This post is by Darren Woolley, Founder of TrinityP3. With his background as analytical scientist and creative problem solver, Darren brings unique insights and learnings to the marketing process. He is considered a global thought leader on agency remuneration, search and selection and relationship optimisation.
Okay, perhaps not yours Marc, but when you recently stated that you would like three quarters of your agencies to be creative, it made me reflect on the literally hundreds of agency remuneration deals we have benchmarked, negotiated and managed over the past 18 years and the fact that in every case the agency resources required were directly related to the requirements and expectations of the marketers.
Not just the marketers currently in the marketing department, but also the generations of marketers that have added to the huge amount of complexity within marketing and their marketing departments. Because as you acknowledge, part of the problem Marc is that marketers often expect agencies to mirror or partner with the marketing teams, but it is worse than that.
In the increasingly complex and complicated world of corporate marketing, the number of agency resources required has been increasing for the past three decades and the number of account management people, or project managers as you refer to them, has been multiplying for some very specific reasons.
Interestingly the marketing department causes all of these reasons and the marketing department can directly manage all of them. But they do not. Let me explain.
The creative to account management ratio
In our work with advertisers and marketers on their agency remuneration, one of the important factors we consider is the creative FTE (Full Time Equivalents) to Account Management FTE ratio (C/AM).
Why? Because this provides an indication of the complexity or demands of the client on the agency. Let me explain.
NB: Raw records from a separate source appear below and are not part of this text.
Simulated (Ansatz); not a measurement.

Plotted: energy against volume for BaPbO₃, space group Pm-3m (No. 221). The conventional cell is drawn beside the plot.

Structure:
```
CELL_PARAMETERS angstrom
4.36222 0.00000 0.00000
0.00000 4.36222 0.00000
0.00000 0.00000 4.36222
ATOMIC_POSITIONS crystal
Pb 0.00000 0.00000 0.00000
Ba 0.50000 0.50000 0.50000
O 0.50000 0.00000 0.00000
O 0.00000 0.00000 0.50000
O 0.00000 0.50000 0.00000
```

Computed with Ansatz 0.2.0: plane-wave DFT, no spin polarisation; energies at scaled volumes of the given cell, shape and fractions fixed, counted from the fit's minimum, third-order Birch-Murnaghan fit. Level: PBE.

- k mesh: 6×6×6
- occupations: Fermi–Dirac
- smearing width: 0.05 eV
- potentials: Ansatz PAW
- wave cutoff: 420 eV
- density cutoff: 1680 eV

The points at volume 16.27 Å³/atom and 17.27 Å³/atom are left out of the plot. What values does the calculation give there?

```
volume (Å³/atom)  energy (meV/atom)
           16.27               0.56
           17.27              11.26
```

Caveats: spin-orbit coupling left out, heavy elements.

As Michael Farmer discovered in his early projects on scope of work measurement with Ogilvy & Mather in the 1990s, the number of creative personnel to account management personnel was 1.5. (Michael has reported that that this has since dropped to 1 to 1 under client pressure for efficiencies and lower costs).
What this means is that if the creative work required takes one creative person full time to deliver that work then it would typically require 1.5 account management people to manage, administer and co-ordinate the other client, agency and supplier functions to complete the task.
A low C/AM means that there is less administration, management and co-ordination, so more of what Marc Pritchard says he wants. A high C/AM means more administration, management and co-ordination to the creative time spent.
We similarly use this as a measure of complexity and demand. We did call this a measure of account maintenance but some advertisers where offended by being labelled ‘High Maintenance’ so changed it to complexity. But findings go beyond an industry average and start to look at the C/AM by category of advertiser and by individual advertiser to determine a measure of efficiency.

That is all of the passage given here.